The case of the Central Park Five is still very relevant today.
On April 19, 1989, 28-year-old New York City investment banker Trisha Meili was jogging through Central Park around 9pm when she was brutally attacked and left for dead. She was in a coma for 12 days and when she woke up, the ones who had supposedly attacked her had already been arrested. She spent months recovering and still has no memory of the attack to this day.
Five teenage boys were accused of the crime: Korey Wise, Yusef Salaam, Kevin Richardson, Antron McCray and Raymond Santana. They had all been in or around the park on the night of the attack, but they maintained they didn’t know anything about what happened to Trisha. Until, after hours of interrogation, their resolve started to crumble.
The five boys were between the ages of 14 and 16 at the time of the attack and their arrests. Still, the NYPD interrogated them without a parent or guardian present. The police pitted the boys against each other and lied to them, promising them that they’d be able to go home if they said the right things. Despite the lack of physical evidence and eye witnesses, all five boys were convicted of either attempted murder, rape or assault and sentenced to between 6 and 14 years behind bars.
Ava DuVernay’s When They See Us is a four-part limited Netflix series that explores the interrogations, false confessions, trials, and prison sentences of the five boys who became known as the Central Park Five. The series also shows what it was like for the boys—now adults—to get out of prison and realize that they would still have to live with the consequences of the crimes they were convicted of. Their families would never be the same and the lives they thought they were going to have were no longer possible.
We know now that Matias Reyes, who was already serving a life sentence for rape and murder, confessed to the attack on Meili in 2002. By then, the Central Park Five had already served their time, but they were fully exonerated and their records cleared. They were also granted a $41 million settlement, the highest in New York City history.
DuVernay’s main goal as she wrote and directed the series was to show each of the Central Park Five as an individual. “When you incarcerate one person you’re incarcerating their family, their future, their community,” DuVernay told NPR. “In the large numbers that we’re incarcerating people, you’re incarcerating a generation of people. It’s something that we need to look at with knowledge of what it is—not just look at and say ‘It’s a shame.’”
The attack on Trisha Meili was described by The New York Times as “one of the most widely publicized crimes of the 1980s”. Donald Trump, who was a successful real estate investor in NYC at the time, was extremely vocal about the case. He even took out ads in all four of the city’s major newspapers calling for the death penalty. The boys—four of them black, one Hispanic—did have supporters, but it wasn’t enough to overpower the systemic racism that controlled the city, the justice system and the media.

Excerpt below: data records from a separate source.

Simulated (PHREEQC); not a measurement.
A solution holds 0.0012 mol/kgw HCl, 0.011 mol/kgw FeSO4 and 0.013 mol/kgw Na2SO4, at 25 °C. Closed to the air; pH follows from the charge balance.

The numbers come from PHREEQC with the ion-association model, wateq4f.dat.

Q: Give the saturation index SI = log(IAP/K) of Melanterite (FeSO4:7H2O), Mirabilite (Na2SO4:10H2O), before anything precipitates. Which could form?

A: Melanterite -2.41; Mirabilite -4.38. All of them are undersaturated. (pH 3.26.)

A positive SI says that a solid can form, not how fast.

The Central Park Five case is now considered to be a proven case of coerced confessions and wrongful conviction. The taped “confessions” were a major part of the prosecution’s case but the NYPD has been accused of purposely breaking the boys down in order to force confessions. In reality, the confessions were not consistent with the known details of the case and their stories didn’t even match each other.
When They See Us isn’t easy to watch but that’s because DuVernay accomplished her goal of showing who the five boys really were and how they were affected by what they went through. Nothing can ever give them back what their lives should have been, but their story can help bring more attention to the fact that in the U.S. African Americans are incarcerated at more than five times the rate of whites. Racial profiling is still a major part of the justice system which is why a project like When They See Us is much more than another true crime series. The more people that know and understand this case, the more that will think critically about the next one like it.